Olympic Kiting: Is Short Track the way?

Published on November 23rd, 2014

by Ian MacKinnon
Kiteboarding is set to take a vital step closer to a coveted Olympics’ berth when new Short Track racing is showcased at the International Sailing Federation (ISAF) Sailing World Cup Final in Abu Dhabi on November 26-30.

Twenty of Formula kite’s elite men and women course board racers have been invited to the regatta scheduled for four days of intense racing to be staged before a representative of the International Olympic Committee (IOC).

The IOC delegate’s recommendation could be a crucial factor in deciding kiteboard racing’s inclusion in the 2020 Tokyo Games, especially with a radical shake-up in the offing over how new events – rather than sports – are chosen.

Formula kite course racing suffered the bitter disappointment in 2012 of being included in the 2016 Rio Games, only to be excluded months later. Kiteboarding fell at that hurdle because the IOC allocates just ten medal classes for sailing, leaving it to ISAF to choose the sport’s Olympic events. For kiteboarding to be included another event had to be excluded from sailing’s roster.

In 2012 a mid-year council meeting of ISAF – under which kiteboarding falls – controversially voted in kiteboarding and kicked out windsurfing’s RS:X class, though the decision was overturned at the federation’s full annual meeting later that year.

In the intervening years kiteboarding’s governing body, the International Kiteboarding Association (IKA), has continued to lobby and make presentations to the IOC. Many styles of kiteboard racing, including hydro-foiling, were presented. But the IOC “loved” the idea of Formula kite Short Track – racing on a limited field of play to appeal to spectators, television audiences and younger competitors.

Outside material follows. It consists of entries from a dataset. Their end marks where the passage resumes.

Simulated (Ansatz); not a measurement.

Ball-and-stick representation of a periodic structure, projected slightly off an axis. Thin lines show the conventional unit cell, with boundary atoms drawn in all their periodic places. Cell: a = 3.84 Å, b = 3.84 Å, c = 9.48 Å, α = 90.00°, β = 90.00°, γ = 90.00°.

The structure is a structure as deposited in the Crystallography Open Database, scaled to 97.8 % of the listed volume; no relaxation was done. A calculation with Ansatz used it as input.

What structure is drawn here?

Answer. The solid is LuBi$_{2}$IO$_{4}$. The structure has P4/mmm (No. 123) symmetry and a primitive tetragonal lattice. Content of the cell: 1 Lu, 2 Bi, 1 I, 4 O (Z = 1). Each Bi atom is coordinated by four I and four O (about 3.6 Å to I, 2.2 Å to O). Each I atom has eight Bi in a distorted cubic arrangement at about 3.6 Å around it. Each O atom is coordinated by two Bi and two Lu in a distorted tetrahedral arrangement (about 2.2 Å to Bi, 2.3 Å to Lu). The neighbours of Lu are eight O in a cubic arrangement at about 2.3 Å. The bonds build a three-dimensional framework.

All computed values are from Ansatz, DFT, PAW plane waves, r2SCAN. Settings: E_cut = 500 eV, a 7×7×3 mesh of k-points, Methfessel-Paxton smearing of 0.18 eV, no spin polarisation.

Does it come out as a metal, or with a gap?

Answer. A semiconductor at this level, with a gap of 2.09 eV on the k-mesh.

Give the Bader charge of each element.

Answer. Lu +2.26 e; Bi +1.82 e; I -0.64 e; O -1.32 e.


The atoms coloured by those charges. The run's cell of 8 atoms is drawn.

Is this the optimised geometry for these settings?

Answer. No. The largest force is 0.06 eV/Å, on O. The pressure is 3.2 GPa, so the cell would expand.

As things stand, new events would only come up for addition to the Tokyo Games in 2017. But next month in Monaco the IOC executive committee is scheduled to meet and seems likely to approve key reforms that would allow greater flexibility in adopting an event-based, rather than a sport-based, approach for inclusion in the 2020 Games.

Events that measure up against 23 criteria outlined by the IOC – especially high octane ones that build excitement among spectators and can be easily televised and understood by audiences – stand a much better chance of inclusion.

The Short Track Format involves “round robin” heats of five racers who eventually all compete against one another. Heats begin with a reaching start at the windward end of the windward-leeward track, with riders completing two downwind and one upwind leg before a reach to the finish near the shoreline.

The planned 350m-by-350m boundary for the track ensures confined racing, in contrast to a key drawback to Formula kite course racing where riders can be spread out over a large area. Course board races last 12 to 15 minutes, whereas Short Track heats will be only four to five minutes’ long.

“In broadcasting terms that makes it much easier as you can have commercial breaks between heats,” says Markus Schwendtner, IKA CEO. “It sounds funny, or silly. But for the IOC it’s a big issue to make it work for television. Now in our feedback from the IOC we see a difference: there’s excitement. They want to get us in.”

The Abu Dhabi World Cup is a testing ground for “proof of concept”. With 20 competitors – including reigning Formula kite world champions Maxime Nocher and Steph Bridge – the 16 men and four women racing will race in up to 40 Short Track Format mixed heats.

The heats of days two and three will decide the top ten riders, who will race in the semi-finals on the closing day. The fastest four competitors will then fight it out in a single-race final for a prize-money pot of $20,000.

“The winner-takes-all final is important to the IOC,” says Schwendtner. “Anything which makes it an easier story to tell the media.”

Yet the innovations are not without critics among the riders who have already raced in the format at test events.

“Those riders doing well in fleet racing don’t want any change,” says Schwendtner. “Riders arguing against Short Track tend to come from a sailing background and are perhaps more conservative. Those who came from ‘freestyle’ are more open to change and like the fast-paced Short Track. But I think the vast majority is very positive.”

Top-ranked Swiss racer Astrid Berz, who is competing in Abu Dhabi, is a big backer of the Games push. “I think it would be great for us and our sport to get into the Olympics. It would change a lot about the support we get. Right now nobody cares about us. I am a member of the Swiss sailing team, but the national federation only supports Olympic classes and even though I’m ranked number one, they’re not interested in supporting me.”

Conversely Bryan Lake, the current Slalom world champion from the US, is stridently opposed to Short Track. “I personally don’t like Short Track Format because it leads to very non-strategic racing. There’s no reason our courses should be shorter than other [sailing] classes. Those classes have longer courses and go way slower. So if the IOC wants to save sailing in the Olympics, for television purposes they should have ‘freestyle’ or slalom racing.”